Visual Regression Testing
What is it?
Visual regression testing is a form of testing in which you check in an automated fashion if the latest code changes you made had any unintended visual changes.
The perfect example of this is in my day job, I am building a component library which means we build base components, then build components out of the base elements. Over time to create bigger and bigger components, much the same as you would with lego. To make our lives easier we use Material UI for React (MUI) as a base. The reason we do this is that we don’t wish to reinvent the wheel, but we do need the components to look like the design system we have. The problem isn’t that we need a very specific bit of functionality from a button, we just need a button to look like our design system. As a result, we need to style MUI with our design system, which involves overriding the styles set by MUI with ours. This is done by editing a theme file, this file contains all the base components from MUI, giving you access to style each component as you need to.
The problem with this is if you have an input field that is used in two different form controls. Take for example a radio button with a heading and a checkbox with a heading. The headings in our system have different margins from the left, based on how we use them throughout our applications. This means I have to override these two inputs separately in order to not affect the other. This is done more or less with the specificity of CSS.
This is a perfect example of how you override the styles in MUI. Take line 12 for example. This is how you alter the `FormHelperText`’s margin when it’s inside the `FormGroup` component. If for example somewhere else in the theme I override the `marginLeft` property, it will alter all of them. This makes sense when you think about it, this is just CSS after all. However, when you onboard new developers they might not know this, or not understand how the component library works.
In React if I edit the CSS on one page, the likelihood that it affects a completely different page is small, because of our component base system. In MUI and component systems in general, you are altering the CSS that is used readily around the system. Changing the value of `marginLeft` can have untold changes around the system. It’s exactly the same if you have a component in your application that is used extensively. In one part of the application, you might override some styles to have it align a little differently than in another. This is where you get your visual regressions.
This is where Visual regression testing comes into play. There are a number of ways you can do this. I will focus on the simplest and in my mind the coolest one. A little bit of background, we use Storybook. This tool allows you to set up pages that demonstrate in an interactive playground how to use the components we build. The team at Storybook also created a tool called Chromatic. What Chromatic does, is with zero effort it takes each of your stories, it takes a pixel-perfect snapshot, much like a camera and then compares them between Git commits.

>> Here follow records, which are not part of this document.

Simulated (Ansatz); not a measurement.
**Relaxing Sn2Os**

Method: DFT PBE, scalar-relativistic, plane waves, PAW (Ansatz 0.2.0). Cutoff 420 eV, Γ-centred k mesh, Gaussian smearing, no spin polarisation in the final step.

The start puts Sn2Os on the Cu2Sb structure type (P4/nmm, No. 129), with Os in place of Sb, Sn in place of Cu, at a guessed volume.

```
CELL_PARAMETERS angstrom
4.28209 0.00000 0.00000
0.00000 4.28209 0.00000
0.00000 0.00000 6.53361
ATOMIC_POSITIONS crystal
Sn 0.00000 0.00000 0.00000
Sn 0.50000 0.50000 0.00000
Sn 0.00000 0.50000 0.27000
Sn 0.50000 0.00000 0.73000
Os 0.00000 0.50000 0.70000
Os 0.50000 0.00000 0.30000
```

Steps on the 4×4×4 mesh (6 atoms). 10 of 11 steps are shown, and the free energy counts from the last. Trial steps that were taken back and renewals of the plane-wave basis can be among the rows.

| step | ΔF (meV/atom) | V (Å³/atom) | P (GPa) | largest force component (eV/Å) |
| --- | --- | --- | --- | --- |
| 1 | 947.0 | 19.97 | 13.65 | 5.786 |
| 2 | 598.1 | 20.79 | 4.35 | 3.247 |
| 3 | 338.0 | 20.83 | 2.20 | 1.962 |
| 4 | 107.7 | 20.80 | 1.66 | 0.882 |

This results in a flow like so; Make changes, push up code, create PR, Chromatic runs all the stories again checking if each one matches what it previously did, if they don’t match you have to approve or reject the changes manually. This allows you to skip the manual “Yep that looks about right” on every component, and all of its variations. You let the computer do the hard work and then it tells you if anything changes. This makes it dead simple to see when you weren’t specific enough in your CSS, as a result, it catches many regressions you might have.
Why should I care?
In most cases, you might not actually care. If you make a trading application, it's probably unlikely that changing CSS in one part of the application changes it in all. However, you might change the spacing of a button, which changes how a layout in another part of the application looks. This goes back to the older days of the web, targeting a `p` tag is a bad idea as this can hit all `p` tags on the site. This immediately results in a regression that you might not pick up. As you can see this kind of tooling is not only vital for component libraries, but it’s extraordinary for a regular web application as well.
Gone are the days when designers come storming into the room yelling “WHO CHANGED THE ALIGNMENT OF THIS FORM?”. This gets picked up a PR time, where a designer can check, or simply other developers and yourself. Designers notice nigh on everything, but visual regression testing will be perfect. Designers will be much happier knowing that any slight deviations will be picked up early and before they make their way to production.
Making the most out of it
Making the most out of this tool is important. Much like all testing, it’s important to stay on top of this. To make it a critical part of each ticket, something easy to perform, with as little setup as possible. This is why I personally use Chromatic, I have tried other tools with little success. There are other options such as Cypress or Playwright. These are frontend automation testing/e2e testing tools, however, you can use them to test components. In my setup, I was unable to get them to work with our tooling and we relied so heavily on Storybook anyway that it made sense to use a zero-config tool like Chromatic. If you have Cypress already you could use their ‘Component’ testing, coupled with a package that takes snapshots, comparing them between commits. This gets you some of the way there, but Chromatic just takes the stories and runs a pixel-perfect match on them without any setup. Moving on from Cypress, you could also do a similar thing with Playwright, but again I struggled to get this working with Playwright, so your mileage may vary. I would like to note that Cypress and Playwright are primarily used for e2e testing, their component testing capabilities are new or only semi-supported.
Below are some examples of how you can see the differences between two instances of a component. In this example, I made a PR with some changes to the header component. Not only did it show me the differences between the header stories, but it also highlighted the differences that other stories had as a result of the header changes. This is tremendous in making sure a small change doesn’t cascade into many other areas.
Each time you create a PR you can have your stories tested and if they change you can make sure they should have changed. This goes a step further if you then use it with a designer. The designer can look at the end result of your PR, and approve or make suggestions based on anything they see. Each PR also gets a shareable link to send a version of that storybook to others. This could be used to send to a manager or a lead to verify the end result.
As you can see the benefits of testing are quite substantial. In my example, all I did was change the size of a button and “accidentally” added an extra g to the word log. These are all things that could easily happen as you go about your PR. A human struggle to notice this, in fact, if it's a header it might simply shift the content of the page down a few pixels. A computer can see this without an issue and at PR time it’s clearly highlighted to you.
When building libraries such as a component library, this kind of investment into visual regression testing is critical. Furthermore, it’s going to save hundreds of hours of developer time as well as make it easier for new developers to not break an existing design. In summary: Visual regression testing gives you the safety net much like other forms of testing do.